Extremes in spring and summer weather across the Northern Hemisphere have tightened forecasts for the 2010-11 world supply of rapeseed, including canola, and by extension the world supply of oilseeds, providing underlying support to vegetable oil prices.
The U.S. Department of Agriculture on July 9 forecast world rapeseed production in 2010-11 at 57.83 million tonnes, down 2.07 million tonnes from the June forecast and down 2.1 million tonnes, or 4%, from 59.93 million tonnes in 2009-10. Production prospects were trimmed for Canada, the European Union and China.
Canada is the world’s second-largest producer of rapeseed with China holding the number one ranking. The U.S.D.A. forecast Canadian canola (the variety of rapeseed produced in Canada and the United States) production this year at 10.20 million tonnes, down 1.8 million tonnes, or 15%, from the June forecast of 12 million tonnes, and down 1.63 million tonnes, or 14%, from 11.83 million tonnes as the 2009 outturn. The reduction was attributed to a lowering in the forecast for harvested area of canola this season to 5.75 million hectares from the 6.8 million hectares projected in June.

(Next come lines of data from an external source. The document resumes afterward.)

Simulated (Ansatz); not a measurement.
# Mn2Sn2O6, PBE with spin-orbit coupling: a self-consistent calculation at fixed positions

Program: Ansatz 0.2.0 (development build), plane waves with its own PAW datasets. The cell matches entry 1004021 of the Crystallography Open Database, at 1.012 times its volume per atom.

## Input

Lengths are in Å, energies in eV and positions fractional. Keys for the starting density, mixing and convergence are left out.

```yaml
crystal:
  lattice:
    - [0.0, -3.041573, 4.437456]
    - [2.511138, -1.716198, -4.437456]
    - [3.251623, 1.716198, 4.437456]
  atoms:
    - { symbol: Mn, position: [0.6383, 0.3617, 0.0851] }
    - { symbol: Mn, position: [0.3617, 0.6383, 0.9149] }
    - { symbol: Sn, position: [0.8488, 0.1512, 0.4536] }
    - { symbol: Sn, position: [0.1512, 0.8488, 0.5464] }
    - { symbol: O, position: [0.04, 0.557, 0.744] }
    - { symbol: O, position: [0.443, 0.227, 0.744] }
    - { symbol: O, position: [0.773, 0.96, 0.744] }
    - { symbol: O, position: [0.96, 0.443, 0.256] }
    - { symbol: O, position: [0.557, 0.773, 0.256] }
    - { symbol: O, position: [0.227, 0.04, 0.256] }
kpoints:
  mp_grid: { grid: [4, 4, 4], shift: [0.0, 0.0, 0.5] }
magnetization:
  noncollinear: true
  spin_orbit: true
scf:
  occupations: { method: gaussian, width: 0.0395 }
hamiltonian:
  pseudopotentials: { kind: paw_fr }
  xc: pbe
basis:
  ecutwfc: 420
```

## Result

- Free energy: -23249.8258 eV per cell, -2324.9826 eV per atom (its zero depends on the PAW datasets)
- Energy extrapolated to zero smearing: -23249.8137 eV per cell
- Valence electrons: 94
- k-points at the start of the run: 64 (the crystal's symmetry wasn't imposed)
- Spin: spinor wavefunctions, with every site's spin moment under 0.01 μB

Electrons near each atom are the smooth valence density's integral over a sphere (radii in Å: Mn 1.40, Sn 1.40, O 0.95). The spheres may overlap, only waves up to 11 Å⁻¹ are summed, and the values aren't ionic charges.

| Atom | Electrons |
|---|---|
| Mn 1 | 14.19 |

In its most recent Oil Crops Outlook, the U.S.D.A. commented, “The planting window in Canada has always been narrow. So when soaking rains in late May extended through June, fields flooded, newly planted seed drowned, and it became impossible for farmers to finish planting.”
Also a factor in the drop in Canadian canola production this year compared with 2009 was a lowering in the forecast average yield to 1.77 tonnes per hectare from an average yield of 1.94 tonnes per hectare in 2009.
The U.S.D.A. projected E.U. production of rapeseed at 20.6 million tonnes, down 0.4 million tonnes, or 2%, from the June forecast and down 0.85 million tonnes, or 4%, from 21.45 million tonnes in 2009. The U.S.D.A. commented, “In France, a dry spring is expected to sharply curtail rapeseed yields from a year ago. The crop reduction could moderate the rise in rapeseed crushing and shrink E.U. ending stocks to a three-year low.”
The U.S.D.A. forecast China’s rapeseed production at 12.8 million tonnes, down 0.2 million tonnes, or 2%, from the June forecast of 13 million tonnes and down 0.9 million tonnes, or 7%, from the 2009 outturn of 13.7 million tonnes.
The Ukraine also is a significant producer of rapeseed, and that nation was in the grip of a drought said to be the worst since the 1970s. Yet, the U.S.D.A. projected Ukrainian rapeseed production this year at 2 million tonnes, unchanged from the June forecast and up 5% from 1.9 million tonnes in 2009. A U.S.D.A. analyst observed rapeseed in Ukraine is an autumn-sown crop “so it may have matured before the worst of the dryness. A majority of Ukraine’s crop has already been harvested, which will help provide data for updated production estimates.”